This year I had the opportunity to attend (and keynote!) Chicago Roboto. It was great to have an Android conference in Chicago. I grew up in the area, and was more than excited to be back. It was the second conference I went to in April, and was the perfect way to wrap up my travels.
The conference started off with a great keynote by Jake Wharton and Jessie Wilson about how HTTP works. We are often concerned about the client side, or server side, but not too much about how they communicate. They provided an understandable description of this middle bit of our work, and how it affects the speed of our applications.
There were so many other great talks at the conference as well. It's difficult to pick only a couple to talk about. Mallika Potter encouraged us to make our apps accessible to the 1 in 5 people in the US with a disability. I learned a bunch from Jonathan Maltz about what it takes to be a great mentor. Huyen Tue Dao also got me really excited to try out Constraint Layout. These are only a few of my favorites, and I encourage you to check out the videos.
While there, I was also able to give my talk about decompiling Kotlin as the day 2 keynote. In it, I showed how decompiling Kotlin bytecode into Java can help inform us about how Kotlin works.
The community of the conference was also a great one to walk into. There was about 180 attendees, which was a great size to get to really know your fellow conference attendees. As with many tech conferences, there was a minority of women, but those of us who were there were able to join together as a strong representation.
Of course, what is a conference without stickers! I brought Kotlin and Collective Idea stickers with me to share. We had a fun time searching for our favorite stickers.

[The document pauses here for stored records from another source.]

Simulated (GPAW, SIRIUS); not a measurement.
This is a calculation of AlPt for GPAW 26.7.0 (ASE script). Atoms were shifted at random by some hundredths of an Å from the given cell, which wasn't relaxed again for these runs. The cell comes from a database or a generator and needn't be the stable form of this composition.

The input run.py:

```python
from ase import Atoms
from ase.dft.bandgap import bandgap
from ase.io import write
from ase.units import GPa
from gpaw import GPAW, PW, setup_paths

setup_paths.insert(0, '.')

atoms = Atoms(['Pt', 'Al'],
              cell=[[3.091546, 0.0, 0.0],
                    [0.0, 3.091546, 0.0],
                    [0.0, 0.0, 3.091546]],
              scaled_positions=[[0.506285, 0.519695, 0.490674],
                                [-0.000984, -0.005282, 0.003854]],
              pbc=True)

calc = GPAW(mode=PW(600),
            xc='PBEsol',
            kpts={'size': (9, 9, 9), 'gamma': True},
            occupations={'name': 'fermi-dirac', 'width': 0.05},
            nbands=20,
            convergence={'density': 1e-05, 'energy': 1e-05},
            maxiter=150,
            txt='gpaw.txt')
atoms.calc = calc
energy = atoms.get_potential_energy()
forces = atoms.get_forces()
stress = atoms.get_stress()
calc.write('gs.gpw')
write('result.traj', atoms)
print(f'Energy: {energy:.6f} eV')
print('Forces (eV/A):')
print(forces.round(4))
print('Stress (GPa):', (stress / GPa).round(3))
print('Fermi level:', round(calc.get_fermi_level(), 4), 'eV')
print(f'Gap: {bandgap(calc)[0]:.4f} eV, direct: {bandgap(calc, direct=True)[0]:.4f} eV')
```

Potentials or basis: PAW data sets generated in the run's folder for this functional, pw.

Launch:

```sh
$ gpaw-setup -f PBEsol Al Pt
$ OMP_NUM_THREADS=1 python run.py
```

One thing I enjoyed about the conference is their dedication to the community. To be able to reach out into Chicago, and not just huddle in the conference center was through the use of lunch vouchers. Instead of having lunch catered, we had vouchers to some local resturants in the area. This allowed a distribution of the conference's impact, and gave the attendees and opportunity to explore more of the city. I was able to visit the office of some fellow attendees as well because of this.
Collective Idea was a supporting sponsor of the event, and I'm proud of it. Chicago Roboto is just getting started, and I'm excited to see where it goes. I hope to see you there next year!